Excerpts from the Press Briefing by Ari Fleischer, March 28, 2003 (Full Transcript)
MR. FLEISCHER: He also today spoke with Prime Minister Aznar of Spain about events
in Iraq. He currently is having lunch with the Vice President. And
later today, the President will meet with commanders of national
veteran service organizations and he will give remarks in the Rose
Garden about the war in Iraq, the progress that's being made, and the
service and the sacrifice of those who are in our Armed Forces.
Before I take your questions, the United Nations Security Council
has just, moments ago, voted unanimously to reauthorize the
oil-for-food program. The President would like to express his thanks
to the United Nations Security Council for this unanimous action. This
will be a way to help take care of the humanitarian needs of the Iraqi
people, using Iraqi resources. The President is pleased with this
QUESTION: On the event you talked about, earlier
today you said that the President is going to talk about some of the
atrocities that the U.S. says were committed by Iraqi troops.
Yesterday he talked in graphic terms about some of the things that have
been done. Is this part of a campaign or part of a move you see to
continue educate, continue justify the war to the American people?
MR. FLEISCHER: Well, no, I think it's part of describing
the horrible reality that Saddam Hussein is putting his people
through. And this is one of the reasons the President talks about it.
He's talked about it repeatedly. He talked about it repeatedly last
fall; he talked about it during the winter; he talked about it now as
the war, indeed, has begun.
The actions that Saddam Hussein has been taking have been brutal
toward his own people. They have been, previously, before the United
States engaged in this action to disarm him from his weapons of mass
destruction. He continues in that path today.

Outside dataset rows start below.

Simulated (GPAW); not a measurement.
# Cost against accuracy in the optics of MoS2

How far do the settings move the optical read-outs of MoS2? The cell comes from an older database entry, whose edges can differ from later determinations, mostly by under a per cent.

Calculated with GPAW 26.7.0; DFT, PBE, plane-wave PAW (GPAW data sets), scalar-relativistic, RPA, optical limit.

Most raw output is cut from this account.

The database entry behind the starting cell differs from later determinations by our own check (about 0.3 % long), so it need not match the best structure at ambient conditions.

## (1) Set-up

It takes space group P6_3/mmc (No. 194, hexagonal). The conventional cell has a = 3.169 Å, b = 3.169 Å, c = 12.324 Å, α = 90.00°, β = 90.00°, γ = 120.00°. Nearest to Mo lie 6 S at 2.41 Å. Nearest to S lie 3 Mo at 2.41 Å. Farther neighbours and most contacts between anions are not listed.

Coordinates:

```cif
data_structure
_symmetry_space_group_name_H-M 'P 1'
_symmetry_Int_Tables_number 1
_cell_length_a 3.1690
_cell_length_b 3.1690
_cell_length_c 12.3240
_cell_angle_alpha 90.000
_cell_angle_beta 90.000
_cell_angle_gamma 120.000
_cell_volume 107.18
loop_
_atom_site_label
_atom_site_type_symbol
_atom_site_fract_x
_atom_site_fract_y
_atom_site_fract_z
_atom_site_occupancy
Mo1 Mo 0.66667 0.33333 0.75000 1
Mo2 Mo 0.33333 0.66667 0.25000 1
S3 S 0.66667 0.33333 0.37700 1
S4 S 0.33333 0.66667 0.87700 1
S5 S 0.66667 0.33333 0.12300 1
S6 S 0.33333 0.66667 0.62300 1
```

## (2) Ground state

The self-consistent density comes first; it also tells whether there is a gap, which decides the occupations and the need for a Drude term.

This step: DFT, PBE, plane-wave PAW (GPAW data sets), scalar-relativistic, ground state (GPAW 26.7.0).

QUESTION: Why is it important to keep telling people
MR. FLEISCHER: Because it is important always to speak out
on behalf of those who seek liberty. And this is one reason why the
President believes so strongly that once the Iraqi people see that
Saddam Hussein and those around him will be removed from power, they
will welcome freedom, they will be a liberated people. There are
indeed those who are fighting alongside of Saddam Hussein, who have
always been loyal to him, who want to preserve their power, and,
therefore, are willing to go to extraordinary means in terms of the
death squads that are existent on the ground, to enforce the will of
Saddam Hussein. The President will describe it for as brutal as it
QUESTION: Given what General Wallace and other
commanders down the line that we're hearing from embedded reporters are
saying, that this is a greater level of resistance, there's more fight
in the Iraqis than they were expecting, what would be the harm -- I
mean, do you have a policy of not acknowledging at this level, the
political leadership level, what the soldiers on the ground are seeing,
that it may be easily overcome, it may be part of the exigencies of
war, but that we are a little bit surprised at the level of Iraqi
MR. FLEISCHER: Again, I think General Brooks addressed it
and I think it's always been understood that there was going to be
resistance. This is war, there's going to be resistance, there's going
to be fighting. That's why the President said what he said in
Cincinnati in October.
QUESTION: It seems like you're unwilling, as a matter
of policy, to acknowledge that the President and the political
leadership of this government might have miscalculated -- not in any
fatal or even dangerous way, but might have miscalculated the response
of the Iraqi army.
MR. FLEISCHER: I can only tell you the President's
approach. And the President's approach remains exactly as the
President described it to you. The President has faith in the plan.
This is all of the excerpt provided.